(HOST) We Vermonters are known for our expertise at conserving our land and natural resources, but commentator Bill Shutkin says current trends suggest that we may be less skilled when it comes to saving our other critical resource, our people.
(SHUTKIN) demographers are telling us that Vermont will soon have the second oldest population behind Maine, having lost roughly twenty percent of our twenty to thirty-four year-olds — twice the national average — in the last decade. Meanwhile, our workforce is shrinking and three quarters of our public schools have seen their enrollments decline since 2000.
I think what the demographers are really saying is that Vermonters need to begin to reimagine our economic and social policies if we want to have a future with more than just a few people in it. Perhaps we don’t, and would prefer to see Vermont the state replaced by Vermont the park, a continuous stretch of forest and farmland from Pownal to Peacham, flanked by Burlington and a scattering of gateway communities for tourists, telecommuters and those fortunate enough to make a living from their knowledge or their land.

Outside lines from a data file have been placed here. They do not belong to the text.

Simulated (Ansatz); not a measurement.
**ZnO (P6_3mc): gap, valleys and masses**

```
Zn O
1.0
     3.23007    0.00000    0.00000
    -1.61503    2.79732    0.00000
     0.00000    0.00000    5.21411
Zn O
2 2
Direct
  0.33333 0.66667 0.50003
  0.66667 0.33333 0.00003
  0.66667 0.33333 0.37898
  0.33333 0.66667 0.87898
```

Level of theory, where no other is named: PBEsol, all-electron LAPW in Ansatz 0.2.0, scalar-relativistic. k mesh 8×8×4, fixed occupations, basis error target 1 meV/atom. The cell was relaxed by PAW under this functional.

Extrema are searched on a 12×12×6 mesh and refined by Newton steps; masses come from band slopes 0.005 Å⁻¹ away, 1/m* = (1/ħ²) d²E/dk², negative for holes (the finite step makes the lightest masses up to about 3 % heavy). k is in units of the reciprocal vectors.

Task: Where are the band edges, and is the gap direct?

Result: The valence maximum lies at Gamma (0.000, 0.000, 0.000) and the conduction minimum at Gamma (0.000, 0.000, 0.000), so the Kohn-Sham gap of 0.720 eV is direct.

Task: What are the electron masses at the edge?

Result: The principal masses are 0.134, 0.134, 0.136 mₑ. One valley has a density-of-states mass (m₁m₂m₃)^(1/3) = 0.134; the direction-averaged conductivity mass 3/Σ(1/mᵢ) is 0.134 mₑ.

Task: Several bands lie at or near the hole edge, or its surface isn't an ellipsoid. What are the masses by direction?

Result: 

If we want Vermont the state, however, it starts with a new vision, a twenty-first century approach that borrows from the best thinking in community development and civic renewal. There’s no magic involved, just the political will to do a number of things simultaneously, like invest in affordable housing, in downtown revitalization, in workforce development and in hi-tech infrastructure, measures that balance the desire to protect small town character and scenic landscapes with the imperative of attracting the young families and workers who comprise Vermont’s future generations.
A new vision for Vermont would build on the state’s recently enacted Growth Centers bill and the tried-and-true work of the Vermont Housing and Conservation Board by creating a bold enterprise program to seed and support small to mid-size businesses from agriculture to green technology to internet retail. It would seek to recruit new immigrant communities who bring entrepreneurial energies and a strong work ethic and, in turn, help attract younger residents increasingly accustomed to cultural diversity and its myriad social benefits.
Next, we need to elevate our bedrock environmental law, Act 250, by making it Vermont’s human resources statute, its magnet for luring the developers and businesses who understand the relationship between quality development and quality of life. We need to compliment the Act’s emphasis on regulation with incentives like a green development fund and location efficiency credits to encourage sound land use decisions — for example, building affordable, energy-efficient modular townhouses near schools, stores and employment centers.
The environmentalist David Brower once said about pessimism, “It’s a luxury we can no longer afford.” I like to think about Vermont’s population estimates in the same spirit, as an opportunity disguised as something else. If we look at it this way, then no matter what the demographers say, the future looks bright.
Bill Shutkin is president of the Orton Family Foundation and a Research Affiliate at MIT.